A consistently coupled isogeometric–meshfree method

A consistently coupled isogeometric–meshfree method is presented. This method takes advantage of the geometry exactness of isogeometric analysis and the refinement flexibility of meshfree method. The coupling of isogeometric approximation and meshfree approximation is based upon the reproducing or consistency conditions which are crucial for the coupled method to achieve the expected optimal convergence rates. It is shown that unlike the reproducing kernel meshfree shape functions which satisfy the reproducing conditions with the nodal points as the reproducing locations, the monomial reproducing points for different orders of B-spline basis functions in isogeometric analysis are different and consequently a rational method is proposed to compute these reproducing points. Both theoretical proof and computational justification of the reproducing conditions for B-spline basis functions are given. Subsequently within the framework of reproducing conditions, a mixed reproducing point vector is proposed to ensure arbitrary order monomial reproducibility for both B-spline basis functions and reproducing kernel meshfree shape functions, which leads to a consistently coupled approximation with smoothing transition between B-spline basis functions and reproducing kernel meshfree shape functions. Consequently a coupled isogeometric–meshfree method is established with the Galerkin formulation. The effectiveness of the proposed coupled isogeometric–meshfree method is demonstrated through a series of benchmark numerical examples.

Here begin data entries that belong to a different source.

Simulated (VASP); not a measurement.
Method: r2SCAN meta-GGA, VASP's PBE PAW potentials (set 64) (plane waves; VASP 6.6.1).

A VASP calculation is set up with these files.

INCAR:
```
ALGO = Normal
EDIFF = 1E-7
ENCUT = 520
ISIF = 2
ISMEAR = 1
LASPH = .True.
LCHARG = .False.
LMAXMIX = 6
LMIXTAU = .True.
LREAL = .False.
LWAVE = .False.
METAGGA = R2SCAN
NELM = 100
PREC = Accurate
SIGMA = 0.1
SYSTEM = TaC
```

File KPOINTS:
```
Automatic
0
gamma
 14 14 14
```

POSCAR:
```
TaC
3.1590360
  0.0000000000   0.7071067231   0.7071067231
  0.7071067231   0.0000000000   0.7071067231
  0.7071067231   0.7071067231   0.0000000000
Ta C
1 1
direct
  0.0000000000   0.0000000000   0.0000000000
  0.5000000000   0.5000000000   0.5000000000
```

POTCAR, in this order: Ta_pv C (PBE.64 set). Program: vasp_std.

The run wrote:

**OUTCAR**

• A consistently coupled isogeometric–meshfree method with arbitrary order monomial reproducibility is presented.
• The reproducing conditions for B-spline basis functions are rationally proposed.
• A mixed reproducing point vector is proposed to construct a consistently coupled isogeometric–meshfree approximation.
• The present coupled method preserve smoothing transition between isogeometric approximation and meshfree approximation.
• Numerical results demonstrate that optimal convergence is ensured by the proposed coupled isogeometric–meshfree method.